Advertising Week Europe heard a strongly positive take on in-housing from a panel put together by The & Partnership that featured its client Lexus, three of its own employees and Verizon Media’s Stuart Flint.
Emma Lane, brand communications manager at Lexus, said that after having worked 15 years "in the old way" and two years so far with a 30-strong team from The & Partnership based in her office, she would not go back.
Lane said the "revolutionary" part of having the agency on site was the greater ease of having what had earlier been referred to as "corridor conversations" – that is fluid discussions about work.
"We’ve got two creatives on site," she told Ben Brown, the panel moderator who had led the project to embed agency teams in Toyota and Lexus' 19 EMEA offices as EMEA lead for the account at M/SIX, The & Partnership's media agency.
"[Embedding those creatives] has allowed them to be much bolder in their ideas, because they know us and our business. There is real trust there. In the old model, you never would have seen the creatives, or rarely."
Lane agreed strongly with a point made by Robin Garton, executive creative director at Pulse Creative, the agency that The & Partnership has embedded in News UK.
Garton said one of the creative advantages of being on site with his client was the ease of tailoring a process to a particular project.
"In the agency model, work starts at the bottom, then goes up a ladder, then across and then up another ladder. [In-house] you can cut corners on some of that and you can have conversations with the people you need at the moment you need to, whether that’s a corridor conversation or a quick meeting. It’s so much easier to go: ‘This isn’t going to work, but what if we do it like that?’"
That brought agreement from Dan Whitmarsh, global chief strategy officer at M/SIX. He said: "For me, 50% of the value of embedding an agency is the corridor conversation. Part of the reason for setting one up is to remove the need for set pieces and waiting for an agency to be able to meet.
"An ECD can bump into a data analyst and say ‘I’ve had an idea but I have no idea how to prove it’ and then half-an-hour later, you have proved it and then that goes into the next meeting you have when you go and talk to the client."
Another advantage, Garton added, was that understanding "the tone of a brand is really important and that’s something you pick up from life there".
However, Flint, vice-president for EMEA and Latin America at Verizon Media, said that although in-housing has a future, that does not mean the old agency model is broken.
"In-housing is happening in pockets. It feels like we’re moving back to a full-service model, whether it’s in-house or out-house, because of the demands clients are putting on us," he said. "It is absolutely relevant to media owners – we have to flex and bend to this new approach."

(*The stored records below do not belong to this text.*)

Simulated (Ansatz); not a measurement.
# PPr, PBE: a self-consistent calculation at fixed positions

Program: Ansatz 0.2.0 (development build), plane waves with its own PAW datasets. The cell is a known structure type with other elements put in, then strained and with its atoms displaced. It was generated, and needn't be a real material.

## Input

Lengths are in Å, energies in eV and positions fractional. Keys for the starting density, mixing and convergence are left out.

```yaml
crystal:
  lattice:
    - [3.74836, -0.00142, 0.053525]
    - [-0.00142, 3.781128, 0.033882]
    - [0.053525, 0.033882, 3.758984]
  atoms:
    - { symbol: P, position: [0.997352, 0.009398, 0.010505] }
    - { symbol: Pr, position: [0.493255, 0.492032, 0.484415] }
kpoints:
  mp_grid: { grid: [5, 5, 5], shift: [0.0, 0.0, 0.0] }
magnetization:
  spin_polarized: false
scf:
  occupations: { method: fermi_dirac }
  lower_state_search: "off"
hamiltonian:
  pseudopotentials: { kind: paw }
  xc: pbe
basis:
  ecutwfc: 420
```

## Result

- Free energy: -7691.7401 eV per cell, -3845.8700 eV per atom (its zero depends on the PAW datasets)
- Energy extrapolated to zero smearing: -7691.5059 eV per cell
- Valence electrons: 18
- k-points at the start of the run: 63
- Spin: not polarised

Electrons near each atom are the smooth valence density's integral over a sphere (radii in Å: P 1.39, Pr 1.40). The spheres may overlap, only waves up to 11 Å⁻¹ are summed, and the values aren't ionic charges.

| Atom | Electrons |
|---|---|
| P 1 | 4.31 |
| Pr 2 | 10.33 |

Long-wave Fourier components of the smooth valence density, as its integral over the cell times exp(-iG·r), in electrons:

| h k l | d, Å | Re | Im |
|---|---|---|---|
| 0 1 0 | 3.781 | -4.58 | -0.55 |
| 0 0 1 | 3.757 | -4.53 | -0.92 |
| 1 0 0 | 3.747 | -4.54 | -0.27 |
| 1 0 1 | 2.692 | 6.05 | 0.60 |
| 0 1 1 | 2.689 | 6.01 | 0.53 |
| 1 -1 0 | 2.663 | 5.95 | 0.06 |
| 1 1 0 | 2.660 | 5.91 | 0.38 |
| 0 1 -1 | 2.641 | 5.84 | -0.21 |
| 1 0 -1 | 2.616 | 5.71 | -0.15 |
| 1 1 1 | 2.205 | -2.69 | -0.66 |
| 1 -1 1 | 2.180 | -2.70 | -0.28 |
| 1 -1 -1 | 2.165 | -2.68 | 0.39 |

However, Flint clarified that in-housing was focused on changes in digital rather than traditional media.
"This is for digital rather than, say, TV," he explained, observing that the industry can tend to cluster around the next big thing, like five-year-olds playing football, at the risk of leaving space in the rest of the pitch.
Flint also cautioned that he didn’t see in-housing working for all clients, and if every brand were to adopt it, it would pose a problem for Verizon Media in terms of meeting clients.
"How do we rep clients in this model? We don’t mind taking a trip to Epsom [where Lexus is based], but there comes a point where if everybody did it, it would become more difficult to facilitate."